The Shakuni Game

*Author:* artha6391

*Tester:* anushka_nagar

*Editorialist:* august_24

# DIFFICULTY:

EASY

# PREREQUISITES:

Prime Factorization

# PROBLEM:

Given an integer N \geq 1, the following operations is performed until N becomes 1:

Choose an integer x \geq 1 that is divisible by N and divide N by x. If x is even, we get A points, else we get B points.

We need to find the maximum number of points achievable.

# EXPLANATION:

Let us first do the prime factorization of N. Let the total sum of even powers be even and the total sum of odd powers be odd.

For example, if N = 180, then N = 2^2 * 3^2 * 5^1. Therefore, even = 2 and odd = 2+1 = 3.

Now the problem can be solved in various cases depending on A and B:

Case 1: A \geq 0 and B \geq 0

• In this case, since both A and B are non-negative, we want to divide N as many times as possible by both even and odd primes.

• Therefore, in this case, the answer will be even * A + odd * B

Case 2: A \leq 0 and B \leq 0

• In this case, since both A and B are not positive, we don’t want to divide N many times as this could reduce the cost. We want to get it done in one go i.e, divide N by N itself.

• Therefore, in this case, the answer will be A if N is even or else it will be B.

Case 3: A \geq 0 and B \leq 0

• In this case, we want to divide N by 2 as many times as possible. We also want to avoid dividing N by odd numbers.

• Suppose y is the maximum odd number divisible by N. If N is even, the first step we could do is divide N by 2 * y and then keep on dividing N by 2. Or else y = N and we need to divide N by N itself.

• Therefore, in this case, the answer will be even * A if N is even or else it will be B.

Case 4: A \leq 0 and B \geq 0

• In this case, we want to divide N by odd primes as many times as possible. We also want to avoid dividing N by even numbers.

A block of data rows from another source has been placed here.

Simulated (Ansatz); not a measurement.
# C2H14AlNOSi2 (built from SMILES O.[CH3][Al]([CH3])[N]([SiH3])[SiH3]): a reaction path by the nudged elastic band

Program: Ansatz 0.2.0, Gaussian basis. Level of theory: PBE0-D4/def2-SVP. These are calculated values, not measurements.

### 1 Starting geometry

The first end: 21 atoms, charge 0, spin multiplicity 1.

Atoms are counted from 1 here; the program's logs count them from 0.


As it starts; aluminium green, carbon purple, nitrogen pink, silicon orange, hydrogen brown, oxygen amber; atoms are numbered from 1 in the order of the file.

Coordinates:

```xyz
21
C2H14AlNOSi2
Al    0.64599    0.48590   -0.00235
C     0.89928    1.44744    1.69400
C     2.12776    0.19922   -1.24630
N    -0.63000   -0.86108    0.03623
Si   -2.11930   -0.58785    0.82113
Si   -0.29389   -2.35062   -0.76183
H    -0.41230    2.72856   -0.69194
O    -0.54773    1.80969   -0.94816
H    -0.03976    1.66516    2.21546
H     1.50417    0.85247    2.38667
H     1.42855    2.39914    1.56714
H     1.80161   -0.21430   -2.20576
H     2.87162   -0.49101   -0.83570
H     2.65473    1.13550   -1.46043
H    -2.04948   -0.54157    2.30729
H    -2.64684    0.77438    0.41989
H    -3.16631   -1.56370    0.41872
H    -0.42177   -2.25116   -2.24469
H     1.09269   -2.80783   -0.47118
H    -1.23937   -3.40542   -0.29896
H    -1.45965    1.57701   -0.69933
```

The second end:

• Suppose N is odd. Then we can divide N as many times as possible by odd primes. If N is even, we want to remove the even part in one operation itself. Then we can continue removing odd primes one by one.

• Therefore, in this case, the answer will be odd * B if N is odd or else it will be odd * B + A.

# SOLUTIONS:

## Setter’s Solution

#include <bits/stdc++.h>

using namespace std;

int main()

{

int tests;

cin >> tests;

while (tests–)

{

int n, a, b;

cin >> n >> a >> b;

int even = 0, odd = 0;

while (n % 2 == 0)

{

n /= 2;

even++;

}

for (int i = 3; i * i <= n; i++)

{

if (n % i == 0)

{

while (n % i == 0)

{

n /= i;

odd++;

}

}

}

if (n != 1)

odd++;

int ans = 0;

if (a >= 0 && b >= 0)

{

ans = even * a + odd * b;

}

else if (a <= 0 && b <= 0)

{

if (even)

ans = a;

else

ans = b;

}

else if (a >= 0 && b <= 0)

{

if (even)

ans = even * a;

else

ans = b;

}

else if (a <= 0 && b >= 0)

{

if (even)

ans = a + odd * b;

else

ans = odd * b;

}

cout << ans << endl;

}

}

## Tester’s Solution

#include <bits/stdc++.h>

using namespace std;

int main()

{

int tests;

cin >> tests;

while (tests–)

{

int n, a, b;

cin >> n >> a >> b;

int even = 0, odd = 0;

while (n % 2 == 0)

{

n /= 2;

even++;

}

for (int i = 3; i * i <= n; i++)

{

if (n % i == 0)

{

while (n % i == 0)

{

n /= i;

odd++;

}

}

}

if (n != 1)

odd++;

int ans = 0;

if (a >= 0 && b >= 0)

{

ans = even * a + odd * b;

}

else if (a <= 0 && b <= 0)

{

if (even)

ans = a;

else

ans = b;

}

else if (a >= 0 && b <= 0)

{

if (even)

ans = even * a;

else

ans = b;

}

else if (a <= 0 && b >= 0)

{

if (even)

ans = a + odd * b;

else

ans = odd * b;

}

cout << ans << endl;

}

}

## Editorialist’s Solution

#include <bits/stdc++.h>

using namespace std;

int main()

{

int tests;

cin >> tests;

while (tests–)

{

int n, a, b;

cin >> n >> a >> b;

int even = 0, odd = 0;

while (n % 2 == 0)

{

n /= 2;

even++;

}

for (int i = 3; i * i <= n; i++)

{

if (n % i == 0)

{

while (n % i == 0)

{

n /= i;

odd++;

}

}

}

if (n != 1)

odd++;

int ans = 0;

if (a >= 0 && b >= 0)

{

ans = even * a + odd * b;

}

else if (a <= 0 && b <= 0)

{

if (even)

ans = a;

else

ans = b;

}

else if (a >= 0 && b <= 0)

{

if (even)

ans = even * a;

else

ans = b;

}

else if (a <= 0 && b >= 0)

{

if (even)

ans = a + odd * b;

else

ans = odd * b;

}

cout << ans << endl;

}

}